WTO Digital Trade Talks Stall as U.S. and India Clash Over Moratorium
Jamieson Greer and India's negotiators deadlocked in Yaoundé over whether to make the 1998 digital tariff moratorium permanent, risking the first lapse in 27 years.

Jamieson Greer walked into the World Trade Organization's final negotiating session in Yaoundé, Cameroon, on Sunday with a clear position: another short-term extension of the digital trade moratorium was not what Washington came to accept.
Across the table, India's negotiators were equally firm. New Delhi had signaled a willingness to accept a two-year renewal of the moratorium, the rule that since 1998 has prevented WTO members from imposing customs duties on electronic transmissions, but remained opposed to making that protection permanent. The result was a standoff that threatened to let the moratorium expire entirely, a lapse that would represent the first opportunity in 27 years for governments to begin taxing downloads, streaming video, and cloud services at the border.
The moratorium has been renewed on a biennial basis since the late 1990s and, in practice, has underpinned the tariff-free international movement of music, software, and digital content that major U.S. cloud and streaming companies depend on. For the United States, allowing another temporary extension risks kicking the same political fight two years down the road; for India and other emerging economies, permanence means locking in what they see as a structural advantage for wealthy-country digital providers without receiving compensating concessions on technology transfer or digital-trade capacity building.
"If the moratorium does not get extended, the U.S. will use it as an excuse to beat the WTO on the head," one senior diplomat warned, a statement that captured the wider frustration of Western delegations watching a foundational digital trade rule teeter on the edge of expiration.

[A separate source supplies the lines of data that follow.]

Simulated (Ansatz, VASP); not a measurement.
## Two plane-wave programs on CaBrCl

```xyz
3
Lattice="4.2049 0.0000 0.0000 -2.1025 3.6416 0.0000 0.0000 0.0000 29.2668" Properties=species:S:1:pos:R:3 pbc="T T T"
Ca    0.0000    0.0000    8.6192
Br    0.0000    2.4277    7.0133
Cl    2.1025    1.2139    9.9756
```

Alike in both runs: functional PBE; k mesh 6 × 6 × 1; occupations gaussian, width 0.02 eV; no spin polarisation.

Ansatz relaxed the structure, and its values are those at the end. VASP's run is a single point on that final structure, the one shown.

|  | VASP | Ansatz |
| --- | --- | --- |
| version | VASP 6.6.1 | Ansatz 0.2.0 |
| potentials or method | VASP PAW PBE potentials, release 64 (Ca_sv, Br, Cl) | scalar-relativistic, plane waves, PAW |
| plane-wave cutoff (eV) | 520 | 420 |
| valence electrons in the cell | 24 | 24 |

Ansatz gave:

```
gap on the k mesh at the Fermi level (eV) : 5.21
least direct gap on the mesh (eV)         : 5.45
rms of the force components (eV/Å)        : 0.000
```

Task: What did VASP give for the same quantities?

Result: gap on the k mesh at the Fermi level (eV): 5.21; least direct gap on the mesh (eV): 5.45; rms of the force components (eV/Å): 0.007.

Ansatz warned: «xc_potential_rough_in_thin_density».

Business leaders present at the ministerial in the Cameroonian capital warned that even a brief lapse could produce immediate uncertainty for multinational digital companies and cloud providers, potentially triggering a patchwork of divergent national tariffs that would raise costs for end users and complicate supply chains built on the assumption of predictable cross-border rules.

India's resistance carries a logic that resonates across the developing world. Permanent protection for tariff-free digital transmission, without compensatory commitments, effectively freezes in place an arrangement that overwhelmingly benefits companies headquartered in the United States and other high-income economies. Deloitte and other trade analysts have framed the standoff as a proxy for broader WTO tensions: market access asymmetries, development priorities, and industrial policy ambitions that rich and poor countries continue to weigh very differently.
Any permanent settlement that could satisfy both sides would likely require the United States to offer meaningful concessions, whether a phased implementation timeline, explicit technology transfer commitments, or other measures that give developing economies a tangible stake in the outcome. Short of that, the gap between Greer's call for permanence and India's two-year extension remained, as Sunday's session drew to a close, the central obstacle to an agreement.
The failure to resolve the moratorium question carries a reputational cost for the WTO itself. An organization already under pressure to demonstrate relevance in a digital-era trade environment could ill afford to let a 27-year-old rule lapse, not because of principled opposition to digital trade, but because two of its most powerful members could not close a two-year gap in ambition.